3. It may be that I am addressing some who are about to leave this congregation for other distant assemblies; and, if so, I hope I may be the bearer of seasonable comforts. I have spoken to some just now whose faces we may not perhaps see again, who are going far away, to their great sorrow, and to our intense regret. I saw the tear when they said goodbye to us, and to the house they have loved so well. Go in peace, and God be with you, my beloved. What more can I say? You are going to leave your native land: whether you shall ever return to it again is written in the decree of providence, but is all unknown to you. Do not be concerned, for we are all exiles, and are journeying towards the dear fatherland, where we shall be at home for ever. Others, it may be, are now making a very important change in life: moving to another home, or looking for another occupation altogether. Many of us here who are serving the Lord are going forward to new work, planning new service for the Lord. At such a time this word will be particularly precious to all in a changing state, if the Holy Spirit will lay it home to their hearts: “My presence shall go with you, and I will give you rest.” Come, then, you who bid farewell to old England’s shores, you who move to a strange family, you who in any sense move your tents and advance toward the unknown land — come, I say, and listen to these gentle accents, “My presence shall go with you, and I will give you rest.”

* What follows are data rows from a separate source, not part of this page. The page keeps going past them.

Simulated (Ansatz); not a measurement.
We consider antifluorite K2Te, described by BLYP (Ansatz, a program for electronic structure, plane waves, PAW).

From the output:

4. We will think of the subject in this way: — First, what are the benefits of this presence? Secondly, to be practical, what are the demands of this presence if we are to enjoy it? And then, thirdly, what is the choice blessing which is appended to this presence — “I will give you rest?”
5. I. First, then, WHAT ARE THE BENEFITS OF THE DIVINE PRESENCE WHICH IS PROMISED HERE? “My presence shall go with you.”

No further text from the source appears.